Why does the United States stand at a crossroads in its effort to redefine its position in the international marketplace?

September 6, 2010

Why does the United States stand at a crossroads in its effort to redefine its position in the international marketplace?

Globalization, in the most stealth-like manner, has radically changed the United States of America over the last 30 years. It has caused a crisis of identity — a feeling of national insecurity which, in many respects, is more similar to Germany's pre-war Weimar cynicism and nastiness than to American optimism.

This is because, in every practical sense, globalization has de-industrialized the United States' traditional manufacturing base — and that process is forcing us to redefine who we are.

What is apparent now, but was difficult to discern in globalization's early days, is how rapidly the U.S. economy has lost much of its old line-manufacturing base.

In 1982, industrials made up 67% of the companies included in the Dow Jones Industrial Average. Today, they represent only 30%. Meanwhile, the number of technology firms increased from 3% of the Dow to 17% — and financial companies rose from 3% to 13%.
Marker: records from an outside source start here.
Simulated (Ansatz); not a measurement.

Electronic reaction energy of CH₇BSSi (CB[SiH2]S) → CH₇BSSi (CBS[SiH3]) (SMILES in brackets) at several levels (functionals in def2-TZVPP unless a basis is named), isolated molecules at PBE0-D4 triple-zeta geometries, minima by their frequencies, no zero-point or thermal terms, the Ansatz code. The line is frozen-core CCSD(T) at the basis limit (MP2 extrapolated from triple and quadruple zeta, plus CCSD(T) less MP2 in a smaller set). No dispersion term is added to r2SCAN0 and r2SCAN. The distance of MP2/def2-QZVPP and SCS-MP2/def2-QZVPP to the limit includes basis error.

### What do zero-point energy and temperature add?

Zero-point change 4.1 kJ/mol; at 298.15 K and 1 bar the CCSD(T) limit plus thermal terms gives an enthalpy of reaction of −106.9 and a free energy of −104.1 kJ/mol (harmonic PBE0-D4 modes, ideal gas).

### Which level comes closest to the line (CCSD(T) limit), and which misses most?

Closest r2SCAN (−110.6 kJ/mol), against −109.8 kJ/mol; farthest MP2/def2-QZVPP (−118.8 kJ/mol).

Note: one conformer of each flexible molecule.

Today, 75% of the Dow's components could be classified as nonindustrial.

The Dow's composition, as drastic as the change may seem, does not truly reflect how the U.S. economy has changed. For even though industrials still make up 30% of the index, it fails to show that much of U.S. manufacturing in the new globalized economy is not what it once was.

For many companies, manufacturing today is not manufacturing at all. It is instead sourcing, assembling, designing, marketing and financing: essentially, international trading. For example, a car made in the United States today easily could have its engine, tires and other components made in factories abroad.

In the technology sector, the so-called growth business, this is even more likely than not — with cell phones, computers and various other products that don't even go through the assembly stage in the United States.

The decimation of manufacturing in the United States calls into question one of the country’s unique economic advantages: its continental market. It was an advantage so strong that it had a profound influence on the American character.

From colonial times, the United States was in the eyes of its beholders a special place — different, like a city on a hill, unlike the unwashed urban masses of Europe. This myth of American exceptionalism was strongly reinforced by overwhelming achievements and the can-do attitude of the U.S. industrial revolution after the Civil War.

From 1860 to 1900, the United States went from hovering around being the eighth- or ninth-largest economy in the world to being by far the largest — a trajectory in time not too dissimilar to that of today's China.

Unlike Britain, France, Germany and Japan, the industrializing United States did not have to seek colonies as markets or as sources of raw material. And it did not need to see its neighbors as competitors. The United States at that time had the bounty of the New World supported by a massive open immigration policy.

The chain reaction of massive pools of cheap labor, the technological innovations of the industrial revolution and a land rich in raw materials and agriculture, created an almost perpetual motion machine of growth feeding off of and creating the world's first modern continental marketplace.

It was a marketplace so plentiful that its very existence proved the reality of American exceptionalism. America was the arsenal of democracy.

Michael E. Porter of Harvard University writes about the competitive advantages of nations. He calls them "factors" and "demand" conditions.

During the second half of the 19th century, the United States was gaining an advantage in all of these areas. By "factor," Porter means human, physical, knowledge, infrastructure and capital resources.

His "demand" side of the list includes the composition of home demand, size and pattern of growth and rapid home market expansion. The United States, with its supercharged continental market, played to all of these strengths.

U.S. industry, geographically free from nearby international competition, had the advantage to achieve economies of scale and learning that simply was not available in other countries.

But globalization has erased Porter's advantages — and has thus challenged the United States' belief in itself. The United States' continental market has been taken over, in a semi-nonfriendly way, by the international marketplace.

The traditional American manufacturing industries, which were the economic legs that supported the American ideology of exceptionalism, have withered.

And once again, as under Franklin Roosevelt, the United States is being forced to go through the wrenching political process of redefining its myth.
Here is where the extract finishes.